The Perfect Storm

July 11th, 2022 by admin Leave a reply »

As you can see, there are 2 stages that follow one after another that lead to the creation of a Perfect Storm and opportunity to purchase real estate at incredible values – The Housing Speculation or Run-Up phase and the Market Collapse. We will examine each of these phases so you are more informed on what has led us to this perfect point in time to invest in real estate.

But first, we need to examine the most important issue a real estate investor must evaluate when choosing where and when to purchase a real estate investment – LOCATION.

Underlying Market Strength

I’m sure you’ve heard the age-old adage, “location, location, location”. I have a different spin on this saying. Mine goes more like, “location, timing, cash-flow”. Nevertheless, location is still number one on the list. If the underlying market is not strong with potential for rental and value increases in the future, then what’s the point of investing in the first place?

First, let’s look at Metropolitan Phoenix as a whole for location. Why the heck would you want to buy property in the middle of the desert?
Even though our market is severely depressed right now, Phoenix has shown remarkable resiliency and long term value appreciation for a number of reasons:

(1) Climate – People want to live here because of the warm, sunny weather. It is why snow-birds come in flocks for the winter and to retire. We all know that the baby boomers are reaching retirement age.
(2) Affordability – Phoenix is one of the most affordable places to live in the US. While this statistic took a temporary hit during the last boom, we have fallen back down to being extremely attractive to business based on real estate values, labor pool and overall cost of living. This will continue to attract business, labor and retirees to the area for the long term.
(3) Standard of Living – very high. Ease of commuting, and a fresh young, vibrant city leads people to want to live here.
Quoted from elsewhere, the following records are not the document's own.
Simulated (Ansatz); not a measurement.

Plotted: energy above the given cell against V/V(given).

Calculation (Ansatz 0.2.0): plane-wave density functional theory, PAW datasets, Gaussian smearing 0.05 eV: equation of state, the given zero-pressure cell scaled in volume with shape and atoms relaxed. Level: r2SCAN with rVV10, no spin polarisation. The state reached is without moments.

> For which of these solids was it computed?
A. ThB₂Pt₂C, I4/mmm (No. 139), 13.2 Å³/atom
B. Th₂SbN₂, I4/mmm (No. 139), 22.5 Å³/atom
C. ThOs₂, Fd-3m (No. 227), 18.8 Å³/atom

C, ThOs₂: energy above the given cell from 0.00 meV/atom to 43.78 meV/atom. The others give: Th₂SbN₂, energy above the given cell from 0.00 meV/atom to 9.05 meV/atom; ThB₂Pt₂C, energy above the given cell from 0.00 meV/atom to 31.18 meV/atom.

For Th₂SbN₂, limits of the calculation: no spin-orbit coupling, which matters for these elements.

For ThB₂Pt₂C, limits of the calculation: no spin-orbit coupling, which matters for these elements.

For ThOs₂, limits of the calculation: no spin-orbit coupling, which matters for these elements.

These factors have led to the remarkable positive population growth Metro Phoenix has experience for the past 50 years. Even during times of economic hardship, people still continue to move here at a remarkable pace. This puts pressure on the housing market and inevitably leads to appreciation.

After deciding that Phoenix is the right spot to invest in real estate, your next task it to pick a sub-market within the metro region that makes the most investment sense. Some of the most important factors include:

(1) Area of greatest price declines
(2) Proximity to employment
(3) Proximity to amenities
(4) Quality of area
(5) Strength of rental market/values

These will be discussed later in this report and a qualified real estate professional can assist you in selecting sub-markets to invest in that match these criteria.

The Residential Housing Value Run-up

Phoenix real estate has always appreciated at a steady pace with the exception of a few massive run-ups in value followed by sharp declines. The decline of the late 1980s was briefly reviewed above. So what has caused the latest mass-speculation and run-up in values between 2003 and 2006?

Well there were a few culprits that acted together to create this latest debacle.

(1) Underlying Market Strength – As stated above, Metro Phoenix has inherent underlying market strength. That is what got the ball rolling and led to the mass speculation for 3+ years.

(2) Cheap Credit – Interest rates came down to unheard of levels making it easier to buy more assets with less money.

(3) Overabundance of Credit – It started in the late 1990s when Bill Clinton passed legislation freeing up credit to allow more people to buy homes – the sub-prime mortgage market was created. People that really shouldn’t have been buying homes in the first place were not only buying homes, but purchasing larger properties than they could afford. As credit loosened and values started to increase, a run on equity lines of credit and refinancing freed up the equity in people’s homes and allowed them to spend ‘invisible’ equity in the consumer markets on durable goods and services. This created the economic boom that we all experienced in the early to mid-2000s. The result: even homeowners that bought early in the boom and saw their property values increase 50-100% over a 5-6 year period had little to no equity left in their homes by the end of this appreciation cycle as they leached it all out through equity lines of credit and other borrowing methods.